‘The Librarian Is In’ at The New York Public Library This Holiday Season
Librarians to offer the public free reading recommendations on Twitter, via web form, and in a special booth at the landmark 42nd Street building
DECEMBER 4, 2015 – The New York Public Library is playing matchmaker this holiday season, helping members of the public find their one true… read.
The Library’s Readers Services department will offer personalized, one-on-one book recommendations throughout December at a booth located in the Fifth Avenue lobby of the iconic Stephen A. Schwarzman Building on 42nd Street. Librarians Lynn Lobash and Gwen Glazer will staff the booth—called “The Librarian Is In”—during select hours on Mondays, Wednesdays and Fridays from Dec. 7 until Dec. 23, helping anyone find the perfect book for themselves or as a gift.
“Reading is a very personal thing, and the whole key to enjoying it is to find the right book, the one that gets you excited and interested and unable to stop turning pages,” said Lobash, manager of the Readers Services division. “Finding that book and experiencing that joy is a real gift. We’re here to help. This is what librarians do.”
The Librarian Is In booth will be staffed between 10 a.m. and 11 a.m. and 2 p.m. to 3 p.m. on Mondays and Wednesdays. It will be staffed between 2 p.m. and 3 p.m. on Fridays.
For those who can’t make it in person, the Readers Services team offers recommendations in a host of other ways, including:
- Twitter office hours: Every Friday from 10 a.m. to 11 a.m., Lobash and Glazer give book recommendations live on Twitter via the @NYPLRecommends handle and the hashtag #TheLibrarianIsIn.

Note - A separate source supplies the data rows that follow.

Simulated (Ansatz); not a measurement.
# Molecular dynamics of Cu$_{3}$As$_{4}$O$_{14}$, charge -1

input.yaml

- “What Should I Read Next” Web Form: Readers can log in here at any time of day, share some basic information, and get a personalized recommendation of three books emailed back in about three business days.
- Curated Browsing Tool: Once every three months, Lobash, Glazer, and other NYPL librarians recommend 100 books, which are placed in an interactive web tool. Visitors to the tool answer basic questions, and the tool immediately recommends books from that top 100.
- Book lists: Every week, a team of NYPL librarians creates multiple subject-based lists, which can be read here.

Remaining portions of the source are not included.